A.'s understanding of Horace's meters is less easy to accept. No translator can be blamed for begging off the task of rendering Latin lyrics in their original meter. But the swagger of A.'s "I have put a stethoscope to the heartbeat of the poetry" is undercut by his claim that whereas poetry is musical, Horace's meters are only visual (his italics): "Syllable-counting is primarily visual," A. tells us. "All of this I have dispensed with and instead listened to Horace's pulsations." He has done so, he says, according to the view of H. J. Rose that accent is more prominent than quantity in Latin verse. A's own pulsations are mostly prosy: he does not allow any rhythmic pattern to persist long enough to be felt as a meter. Some of his poetic successes, though, come in opening lines whose rhythm is palpable:

Maecenas descended of ancestral kings (Odes 1.1.1)
Often Faunus swiftly flies (my favorite, Odes 1.17.1)
So long as I was loved by you (Odes 3.9.1)
I have erected a monument more durable than bronze (Odes 3.30.1)

Horace's complex language is enough to try the wits of any professional Latinist. It should come as no surprise that it also trips up a gifted amateur. In spot checking A.'s English versions, I have found places where misunderstood Latin appears to lie behind his choice of words. In Odes 1.1.31, Nympharumque leves cum Satyris chori cannot be "agile nymphs ... with lively Satyrs" but agile bands of nymphs with Satyrs. Horace's mythological vignette is deliberately and correctly asymmetrical: as Greek vase paintings show, the loutish Satyrs are rarely a match for the nymphs they stalk. In Odes 3.1.11, the nobleman who comes down to the Campus Martius does so as a candidate for office (petitor, OLD 3), not "to compete in games." A line later, moribus and fama are not "philosophy and fame" but character (OLD 5) and reputation (OLD 5). Horace is still talking at that point about qualifications for public office. In Odes 3.9.12, animae does not mean "her soul" but my sweetheart (OLD 7b), as we see from the substitution of puero, my boyfriend, in 3.9.16.

A's poetic idiom is generally clear and modern, though he occasionally slips into archaizing inversions ("Better will you live, Licinius" and "bold and valiant show yourself" to preserve Horace's word order in Odes 2.10) and he is excessively given to interjections of "O" and "Oh" (more than 150 times in the translation vs. just 36 in Horace's Odes). The English is usually sober and straightforward, though A. cannot always resist inventing some extra pizzaz, such as a hallowed stream "murmurous with nymphs" (a curiously Romantic note added to Odes 1.1.22), some bodice-ripping ("tear open your unoffending robe" for scindat immeritam vestem at the end of the Tyndaris ode, 1.17.27 f.), and occasional purple patches ("entrapped in life's bitter maze" for rebus in arduis at 2.3.1).
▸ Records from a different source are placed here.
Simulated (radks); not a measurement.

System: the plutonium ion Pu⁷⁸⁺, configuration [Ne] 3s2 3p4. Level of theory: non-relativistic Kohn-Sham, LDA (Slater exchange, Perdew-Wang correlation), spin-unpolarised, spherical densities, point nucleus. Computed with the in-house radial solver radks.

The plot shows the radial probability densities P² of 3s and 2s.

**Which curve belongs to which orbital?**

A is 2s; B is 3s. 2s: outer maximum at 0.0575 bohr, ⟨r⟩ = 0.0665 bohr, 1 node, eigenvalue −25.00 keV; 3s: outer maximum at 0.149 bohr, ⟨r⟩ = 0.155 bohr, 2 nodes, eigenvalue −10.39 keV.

A. provides a few brief notes to the Odes and the Satires in the back of the book and a short bibliography of books in Italian and English. The notes are chiefly on people mentioned by Horace, myths, and historical references. There are a few literary notes. More would have been welcome, such as why the mention of Mercury at the end of the Glycera Ode (1.30.8) gives this pretty epigram an ironic twist. Literary analysis seems not to be A's strong suit, and he wisely keeps it to a minimum.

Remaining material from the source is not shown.